Twelfth Night and Roundhouse Theater

Loved that I got to see this before the Roundhouse tour from Tom. He explained to me the mechanism behind the water bits which was very interesting especially as it was my second favorite part. The best part? Malvolio. He was absolutely wonderful. I also found out the actor is the main character in the Tempest so I’m disappointed that I never go to see it. I’m also disappointed that I didn’t get to see Matilda as it came so highly recommended but by the time I decided to see it I was sold out for every available performance. However, this performance was spectacular. I wasn’t a huge fan of Twelfth Night when I read it, but since Shakespeare was intended for stage not page I’m glad of the opportunity to experience. The experience may have not made it a favorite as it did Antony and Cleopatra, but it did make the story “come to life” more than it can in writing. It was much more enjoyable and I also liked that I was able to see this particular performance. It was in a specialized venue (see below for description) and it also had unique parts such as characters emerging from water at the edge of the stage. The talent was great and I liked that, while it did have the “flashy” water bit, there were not a lot of special effects masking the talent on stage. I find myself preferring shows like this especially for that reason more and more. I really want to know if the actors are good or if there is just a talented technician behind-the-scenes. And I certainly have nothing against them – I do want to be one after all – but in general I find that I want them to play the “backseat” role (and I use that term very loosely since techies are always busy with something and very much in tune with what’s going on on-stage, their jobs, and how the two are fitting together – well they certainly are if they want to keep their jobs) and leave the overly flashy stuff to movies and music videos.

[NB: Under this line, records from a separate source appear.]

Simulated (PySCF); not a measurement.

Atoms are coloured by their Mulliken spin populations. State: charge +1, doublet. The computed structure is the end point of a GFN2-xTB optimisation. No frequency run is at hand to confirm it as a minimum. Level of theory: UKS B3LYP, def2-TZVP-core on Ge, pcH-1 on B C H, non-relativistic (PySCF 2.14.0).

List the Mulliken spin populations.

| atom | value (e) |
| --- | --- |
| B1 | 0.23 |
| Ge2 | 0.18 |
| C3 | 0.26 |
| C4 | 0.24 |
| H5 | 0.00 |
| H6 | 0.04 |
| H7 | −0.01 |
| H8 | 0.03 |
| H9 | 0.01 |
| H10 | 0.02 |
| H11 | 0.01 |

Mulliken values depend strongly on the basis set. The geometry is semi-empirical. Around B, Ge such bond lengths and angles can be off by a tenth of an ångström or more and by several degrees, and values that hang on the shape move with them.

The Roundhouse tour then brought a new level to the production for me. This particular theater within a theater was built specifically for the three plays by the RSC which is going on tour across the pond and then onward from NYC! The move (and continued moves) will be crazy but this also means the Roundhouse is a blank slate – the theater space itself not just the stage. It can be and is used for multiple types of events. The venue began its life as a train station (steam powered trains) but was rendered unnecessary within 3 years. The building was then neglected until finally someone took it over and turned it into an artistic space. I won’t give away any of the secrets of the water bits (used in different shows) and the stage itself – but I will say that it is convertible and the mechanism was quite well designed – it was designed by one man (a kind of engineering type), then pieces were built in the construction warehouses of the RSC and finally a team of 10 guys built the entire inside theater and stage. They then re-set it each time a different play was on and took it down (to travel) a few days after my tour.